How AIM Group pivoted into a $60 billion niche

The founder of AIM Group, Peter Zollman, started his business in 1998 as a two-page newsletter, Classified Intelligence, sold to newspaper executives.
But over the next two decades, the company pivoted to focus on marketplaces instead of newspaper classifieds, dominating the niche and building a seven-figure global enterprise.
This case study shows how entrepreneurial publishers can:
- Transition a client base, in this case away from newspapers with classifieds to marketplace pure-plays
- Develop a global market
- Build a team of 50 contractors with no employees
- Tier and package subscription prices with consulting that sell for thousands of dollars
Today, AIM Group provides reports, consulting, and events to 200 marketplace clients worldwide.
How they did it
In its early years, AIM Group newspaper clients were moving classifieds online and facing an onslaught of competitors. AIM benefited from an early foothold in Europe where newspapers wanted to know how U.S. newspapers responded to the changes.
“Newspaper companies paid me millions of dollars to help them understand what they needed to do to preserve their classified advertising franchises,” Zollman recalls.
“I would tell the folks in Europe, here’s what’s happening across the pond with what was then called New Media. They were very concerned, and at the time, the US was perceived as the leader in what was then called new media,” he said.
“Unfortunately, they just couldn’t evolve successfully.”

As classifieds moved away from newspapers, Zollman did, too. The group began to provide intelligence to emerging marketplace powerhouses, including an emerging international marketplace industry, and their investors.
Craigslist, the original classified killer, ultimately lost its luster as marketplaces facilitated transactions in more sophisticated ways.
Today, “you can buy the car, finance it, pay for things you bought from someone else across the country, put the money in escrow, and have it shipped,” Zollman wrote in a company blog on its 25-year anniversary.
By that time, AIM Group was solidly entrenched in the marketplace niche.
Innovations: No employees, only contractors

AIM Group is like many niche media punching above its weight for a company its size. It has no employees, just 50 contractors – many of them long-term – who create 27 reports running from 50 to 100 pages.
Since clients are “in every continent except Antarctica,” the team of 30 writers is, too.
“There is a writer in Italy covering Italian issues; two in the Middle East and one in Poland covering European countries,” he said.
They have covered how Headhunter launched a LinkedIn-style network in Russia and how marketplaces around the world adjusted to changes in sales tax reporting laws. When Google dropped its job listings, AIM Group was there to report how it would affect large marketplaces.

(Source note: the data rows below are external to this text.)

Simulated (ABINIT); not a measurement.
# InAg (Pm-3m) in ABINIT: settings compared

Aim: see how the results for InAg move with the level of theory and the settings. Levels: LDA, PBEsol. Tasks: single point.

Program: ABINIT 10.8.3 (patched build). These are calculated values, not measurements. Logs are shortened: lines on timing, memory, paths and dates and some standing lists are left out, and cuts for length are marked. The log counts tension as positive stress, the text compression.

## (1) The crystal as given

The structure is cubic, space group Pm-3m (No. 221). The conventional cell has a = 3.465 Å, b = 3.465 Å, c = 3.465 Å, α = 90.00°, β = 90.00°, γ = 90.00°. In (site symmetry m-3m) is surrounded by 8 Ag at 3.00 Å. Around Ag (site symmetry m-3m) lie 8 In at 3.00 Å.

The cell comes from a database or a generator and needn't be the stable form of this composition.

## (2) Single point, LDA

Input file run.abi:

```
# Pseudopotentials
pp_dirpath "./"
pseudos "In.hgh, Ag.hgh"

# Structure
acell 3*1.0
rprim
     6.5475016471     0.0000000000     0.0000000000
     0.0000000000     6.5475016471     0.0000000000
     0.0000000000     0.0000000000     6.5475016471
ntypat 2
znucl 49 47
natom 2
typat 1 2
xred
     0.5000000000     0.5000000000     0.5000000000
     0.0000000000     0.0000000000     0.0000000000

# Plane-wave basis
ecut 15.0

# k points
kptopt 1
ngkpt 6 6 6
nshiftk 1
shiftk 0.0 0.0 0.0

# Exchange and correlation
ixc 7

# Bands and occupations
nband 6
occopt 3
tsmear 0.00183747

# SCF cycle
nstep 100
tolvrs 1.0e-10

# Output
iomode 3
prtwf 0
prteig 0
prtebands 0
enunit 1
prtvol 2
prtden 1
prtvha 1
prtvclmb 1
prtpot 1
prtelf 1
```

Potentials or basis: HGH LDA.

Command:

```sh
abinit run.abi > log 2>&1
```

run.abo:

The stability and coherence of the team are factors when workers are not only remote but also on contract and located all over the world. The editorial “department” is organized around a traditional hierarchy, with a single editor and two managing editors (See how he does it here).
Zollman relies on LinkedIn to find professionals such as writers and salespeople and uses Upwork and Fiverr to find designers and marketers.
Innovations: The Business Model

Aim Group uses a three-tiered revenue model: Intelligence Reports, Consulting, and Events. The latter are held in three countries: AutosBuzz in Portugal or Spain, RecBuzz in Germany or Austria, and the Global Online Marketplaces Summit in Miami.
They do not sell advertising.
The intelligence reports, however, are sold in tiers that top out at several thousand per month.
The first subscription tiers include a monthly paid newsletter, such as “AIM Group Recruitment Intelligence” and “AIM Group Real Estate Intelligence,” and access to the vertical’s archive, ranging from $199 to $249 monthly.
One level up is the AIM Group Marketplaces Report, which includes all 27 reports and “a certain level of consulting” that starts in the thousands for four seats and goes up from there. One client bought 70 seats. For top customers and some public companies, the highest levels packaged with consulting and events can run into the tens of thousands.
“We have a renewal rate better than 90%, so I guess we’re doing something right.”
One last note to niche publishers – Zollman sees opportunities for more niche marketplaces for anything bought and sold, from tractors to insurance.